Posted by The Watch Buyers Group

The First Rolex Dive Watch—The Italian Navy’s Panerai | The Watch Buyers Group

Even many watch collectors would probably be surprised to know that the first dive watch produced by Rolex wasn’t the famous Submariner. It was actually a Panerai. Yes, that Panerai—the Italian watch company popularly known for brawny, generously-sized watches with unique half-moon crown guards. How did an Italian watch company become the first seller of Rolex dive watches? It all started back in Italy in the 1930s.

 The Italian Navy Contract

Officine Panerai was founded in Florence, Italy in 1860. For the next sixty years the company primarily made precision instruments like compasses and other nautical equipment. In the mid-1930s the Regia Marine, or Royal Italian Navy, came calling with a new contract request: a watch suitable for underwater use by Italian frogmen—the navy divers of the elite Decima Flottiglia MAS.The Italian frogmen were highly-trained, daring commandos who specialized in hazardous underwater and seaborne attacks on enemy shipping. They would become feared and respected adversaries of the British Royal Navy in World War II. Panerai didn’t have a watch making capability so they turned for assistance to a company that did: Rolex. Luckily for them, Rolex had perfected the waterproof wristwatch in the previous decade with the immortal Rolex Oyster. It was a relatively simple matter to up-size the Rolex Oyster (the Rolex Reference 2081 of 1928-30 has the same square case shape of later Panerai watches) to the large 47mm case preferred by the Italian divers. The frogmen evidently requested a large watch to make the dial easily readable under all conditions. At the time most men’s watches were around 30-35mm in size, so a 47mm case was clearly intended for for serious combat use—not a fashion statement. It was a perfect example of “function over form.”

 The Early Watches

Rolex supplied the first watches to Panerai in 1936 and originally they didn’t have the  distinctive half-moon crown guards we now associate with Panerai. They looked very much like the aforementioned older Rolex Ref. 2081. The new Panerai Reference 3646 was the first Rolex-made Panerai to have the trademark 3,6,9,12 Panerai Radiomir dial. (The prototype had solid bars at 12, 3, 6, and 9 and dots at the other hour markers.) The Radiomir designation on the dial of the watch referred to the Radium lume used to illuminate the hands and dial in the dark. Radium is highly radioactive and it was famously discovered to have caused many deaths in female factory workers (click here Radium Girls  http://en.wikipedia.org/wiki/Radium_Girls  for further reading) who worked with it in early years. Radium was still used in watch production as late as the 1950s.

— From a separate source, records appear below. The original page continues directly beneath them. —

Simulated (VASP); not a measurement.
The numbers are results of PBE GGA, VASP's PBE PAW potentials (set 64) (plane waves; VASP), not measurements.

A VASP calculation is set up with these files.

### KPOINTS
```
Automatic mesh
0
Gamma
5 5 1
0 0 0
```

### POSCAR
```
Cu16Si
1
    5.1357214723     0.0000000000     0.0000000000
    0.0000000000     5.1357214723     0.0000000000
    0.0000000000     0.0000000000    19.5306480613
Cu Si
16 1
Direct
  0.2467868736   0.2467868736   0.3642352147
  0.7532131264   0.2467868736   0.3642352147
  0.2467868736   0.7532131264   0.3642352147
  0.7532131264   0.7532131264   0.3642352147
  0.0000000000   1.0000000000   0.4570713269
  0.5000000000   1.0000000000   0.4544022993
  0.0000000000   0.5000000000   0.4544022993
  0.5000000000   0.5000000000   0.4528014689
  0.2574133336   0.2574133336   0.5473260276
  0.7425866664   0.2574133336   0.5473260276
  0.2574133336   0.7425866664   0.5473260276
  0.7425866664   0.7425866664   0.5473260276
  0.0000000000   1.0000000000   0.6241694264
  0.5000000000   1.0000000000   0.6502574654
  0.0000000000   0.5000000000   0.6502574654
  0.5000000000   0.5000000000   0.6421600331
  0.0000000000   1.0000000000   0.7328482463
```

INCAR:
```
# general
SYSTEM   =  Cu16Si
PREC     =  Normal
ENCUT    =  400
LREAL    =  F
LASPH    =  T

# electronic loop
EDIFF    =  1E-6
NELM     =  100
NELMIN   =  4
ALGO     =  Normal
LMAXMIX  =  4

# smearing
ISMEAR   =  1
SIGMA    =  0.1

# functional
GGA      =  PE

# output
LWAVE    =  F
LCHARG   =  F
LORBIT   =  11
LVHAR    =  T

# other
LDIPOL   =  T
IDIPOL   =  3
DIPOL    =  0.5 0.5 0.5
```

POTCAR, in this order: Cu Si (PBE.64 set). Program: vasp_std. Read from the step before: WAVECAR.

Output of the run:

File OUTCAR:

Panerai and Rolex later added the crown guard to address the only real weakness of the burly dive watches. They had to be manually wound every day and the gasket that ensured the crown stayed watertight would wear quickly from use. The crown guard helped keep the seal snug and secure and made the watch more waterproof—a matter of life or death to the frogmen. The later models with crown guards were made in small numbers (300) and today all original WWII-era Panerai watches are highly collectible and valuable.

 Panerai Today

The First Rolex Dive Watch—The Italian Navy’s Panerai | The Watch Buyers Group

Rolex supplied their last watches to Panerai in the 1950s for sale to the Egyptian Navy. By then Rolex was selling their own Submariner watches and had little interest in selling dive watches or movements to a competitor. Fast forward to the mid-1990s and Panerai was still little known in the watch world. They only made a handful of watches each year. The company seemed destined for continued obscurity until American actor Sylvester Stallone bought a Panerai Luminor while shooting the movie Daylight on location in Italy. The action star was impressed and commissioned a special run of Slytech-marked Panerai watches, giving away many as gifts to his influential Hollywood friends. This singular event—the kind of advertising you can’t buy—was instrumental in rejuvenating the brand and spawned its burgeoning popularity. But it all started with the first purpose-built Rolex dive watches—the Panerai watches of the 1930s and 40s.